Preventative Maintenance strategy

The preventative maintenance schedule time may be chosen by determining how many failures are tolerable for the business, either using cost, customer safety or some combination of related factors. In our example case, we allow about 10% of the devices to fail. We could shorten the acceptable service life, if we wanted to ensure no failures, or lengthen it, if we were tolerant of more failures.

3. Predictive Maintenance

The goal of the predictive maintenance strategy is to both maximize the useful service life of equipment and prevent failures at the same time. Instead of replacing components on a fixed service life schedule, a perfect preventative maintenance schedule would move the maintenance schedule to a "just–in–time" approach.

The following figure shows how a perfect preventative maintenance strategy could replace any device directly before a failure, maximizing component life, and minimizing failure events.

Predictive Maintenance strategy

Where reactive and preventative maintenance strategies require some initial thought, once the strategy is in place, maintaining the strategy requires little effort. Predictive maintenance strategies, in contrast have assumptions and consequences during and after implementation. The remainder of this article will address some of these concerns.

Predictive Maintenance Requirements

A predictive maintenance ML strategy is a supervised learning process, meaning we have data detailing the full life history of a series of devices. We use this data to characterize how other devices, unseen but assumed to be identical, would behave over their service life.

In order to ensure you have the complete life history of your set of training devices, a supervised ML method will require at least the following:

  • Component life history: The model needs to know when each component was placed into service (this is ), and any periods when it was removed to properly account for service life hours.
  • Component Maintenance history: A failure is often only noted during a maintenance visit, which complicates determining exactly when the failure occurred. Maintenance records may also be useful by knowing when a technician inspected the device. We can use this information to infer the device was actually working correctly. This information can then be used to improve the accuracy of the predictive maintenance model.
  • Event history: To predict failures, the data must contain examples of those failures. A rule of thumb is that your data should contain on the order of 10-30 events per feature you'd like to resolve. This means that your data should contain at least 300 examples of the failure types you are interested in predicting to build a reasonable ML solution. More examples will result in better, more generalizable predictive maintenance solutions.

In general, you will have a mix of devices that have failed, and those that are still in service. Or you may have devices that have failed for the specific reason you are interested in, collected with devices that have failed for other reasons. In both cases, using all the available devices both having and not having failures of interest will help the ML solution discern between the different device behaviors.

Predictive Maintenance Deployment

The examples in the AML gallery describing how to build a predictive maintenance solution. Microsoft has also published many documents targeted to other platforms:

These documents detail the details of feature engineering, ML experimentation, and deployment of a predictive maintenance web service. We refer you to these and other solution approaches referenced therein for the approach that most closely matches your requirements.

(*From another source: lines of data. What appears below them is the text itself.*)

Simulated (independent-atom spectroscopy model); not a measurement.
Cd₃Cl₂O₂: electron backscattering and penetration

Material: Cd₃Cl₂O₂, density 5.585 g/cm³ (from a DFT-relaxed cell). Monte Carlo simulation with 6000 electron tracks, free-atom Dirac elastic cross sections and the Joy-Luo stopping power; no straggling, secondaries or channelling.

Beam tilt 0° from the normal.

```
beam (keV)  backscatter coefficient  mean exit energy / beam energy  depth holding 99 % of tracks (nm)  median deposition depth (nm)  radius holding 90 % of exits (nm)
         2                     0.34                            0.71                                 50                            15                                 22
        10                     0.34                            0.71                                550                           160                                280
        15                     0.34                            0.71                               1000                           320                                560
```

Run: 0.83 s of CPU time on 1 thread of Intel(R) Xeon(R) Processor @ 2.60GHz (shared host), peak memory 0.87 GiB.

Once you have deployed your web service, what will you get and how can the solution guide business decisions?

The predictive maintenance ML solutions are time series (sequential predictions at regular intervals) classification (failure/healthy) models. Classification models can return either the resulting binary answer (fail/healthy), or a probability that the device will fail. The time series approach specifies the failure may occur within a specified window of time.

With the binary return value (fail/healthy), the model can return a set of devices that should be maintained within the time window. With the probability, the model can return a ranked list of devices at risk of failure, where the order indicates devices most probable imminent failures. The decision between these result choices should be driven by the underlying business strategy.

The deployment idea is to periodically run the full population of devices currently in service through the ML web service to score each device. The scored results can be used to either deploy maintenance events, or guide the human in the loop, a maintenance subject matter expert, to make more inform choices on where to deploy limited maintenance resources.

Predictive Maintenance Maintenance

A frequent request centers on retraining the predictive maintenance model. When using standard time series models, the approach is to retrain continually, using the current set of observed data to predict forward in time. In this way, the model is continually being updated to capture changes in behavior not seen in training the original model.

In predictive maintenance settings, retraining our model becomes difficult. To see why, remember that the goal of the predictive maintenance solution is to remove components before they fail. The issue becomes clear by examining the predictive maintenance figure above. If we created a perfect model, the solution would remove all failure events from the population. Since having the failure events is critical to training the supervised method, retraining a predictive maintenance solution would actually degrade the model, since there is now no new information from which the model can learn.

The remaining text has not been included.